Turning to FIG. 3, a system 300 including a tiered non-volatile memory 320 communicably coupled to a host 310 is shown in accordance with one or more embodiments of the present invention. Host 310 may be any device or system capable of transferring data to and from a storage device. Thus, host 310 may be, but is not limited to, a microprocessor, a computer based system, or an interface circuit as are known in the art. Based upon the disclosure provided herein, one of ordinary skill in the art will recognize a variety of devices and/or systems that may serve as a host in accordance with different embodiments of the present invention.

Tiered non-volatile memory 320 includes two tiers of memory. Specifically, tiered non-volatile memory 320 includes a first tier comprising a solid state, non-volatile storage 330 and a second tier comprising a single dimensional hard disk storage 340. Solid state, non-volatile storage 330 may be implemented using any solid state memory technology known in the art. Thus, solid state, non-volatile storage 330 may be implemented using, but is not limited to, flash memory, phase change memory, spin-torque memory, ferroelectric memory, magnetic memory, resistive memory, racetrack memory, oxide trap based flash memory, or other non-volatile, solid state memory types known in the art. Solid state, non-volatile storage 330 provides the advantages of fast I/O access, along with other benefits of solid state devices including reduced power and reasonable reliability. Further, solid state, non-volatile storage 330 provides an ability to translate long and short memory accesses between host 310 and tiered non-volatile memory 320.
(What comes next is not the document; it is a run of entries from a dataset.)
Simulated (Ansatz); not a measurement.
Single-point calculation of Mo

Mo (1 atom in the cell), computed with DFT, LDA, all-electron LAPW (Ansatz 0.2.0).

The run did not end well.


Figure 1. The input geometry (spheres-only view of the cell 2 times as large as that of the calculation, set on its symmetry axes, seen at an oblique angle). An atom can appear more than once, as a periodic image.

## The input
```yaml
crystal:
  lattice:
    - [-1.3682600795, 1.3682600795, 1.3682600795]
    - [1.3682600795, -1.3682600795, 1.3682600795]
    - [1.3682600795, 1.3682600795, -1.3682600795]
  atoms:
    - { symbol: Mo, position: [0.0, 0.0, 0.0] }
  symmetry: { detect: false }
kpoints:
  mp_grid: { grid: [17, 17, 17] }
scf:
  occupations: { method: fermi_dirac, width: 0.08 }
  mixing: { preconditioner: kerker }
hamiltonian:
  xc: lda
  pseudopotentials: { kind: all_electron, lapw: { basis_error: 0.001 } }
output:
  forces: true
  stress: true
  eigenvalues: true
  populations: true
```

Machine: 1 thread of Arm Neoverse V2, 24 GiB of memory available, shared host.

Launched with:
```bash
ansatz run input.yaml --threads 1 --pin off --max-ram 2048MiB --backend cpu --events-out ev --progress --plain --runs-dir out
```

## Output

Single dimensional hard disk storage 340 is a hard disk where the track width is substantially the same width as a write head used for writing data from the disk. Single dimensional hard disk storage 340 may include relatively long sectors of data. Such sectors may be much longer than the access block supported by host 310. For example, such sectors may be 4096 bytes in length, whereas the access length supported by host 310 may only be 512 bytes. Further, single dimensional hard disk storage 340 typically offers lower cost per bit compared with solid state, non-volatile memories, but at increased access latency.

In some embodiments of the present invention, solid state, non-volatile storage 330 operates as a cache to single dimensional hard disk storage 340. Caching between the two levels is governed by a controller circuit 335. Such caching provides an advantage of being able to mask the latency of a read/modify/write instruction from host 310. Said another way, while a read/modify write process may in some cases still be performed between solid state, non-volatile storage 330 and single dimensional hard disk storage 340, the latency caused by such a process is masked from host 310. Alternatively, in some cases solid state, non-volatile storage 330 may include entire sectors (or larger blocks of data) pulled from single dimensional hard disk storage 340, and allow for overwriting only a portion of a given sector. When solid state, non-volatile memory 330 is full and an address is accessed that is not included in solid state, non-volatile memory 330, a cache miss occurs. Such a cache miss causes a write back of at least a sector of data from solid state, non-volatile storage 330 to single dimensional hard disk storage 340 (or an invalidation of a sector of data in solid state, non-volatile storage 330), and a read of a sector of data from single dimensional hard disk storage 340 that includes the address to be accessed. It should be noted that any cache miss support approach and/or cache replacement scheme known in the art may be used to determine whether a cache miss has occurred, and to transfer data between different levels of the cache. As just some other advantages, a lower active duty cycle for tiered non-volatile storage 320 may be used where such a caching scheme is employed. Yet further, because the latency of the read/modify/write process is masked from host 310, the hard disks in single dimensional hard disk storage 340 may operate at a much lower rate of revolution.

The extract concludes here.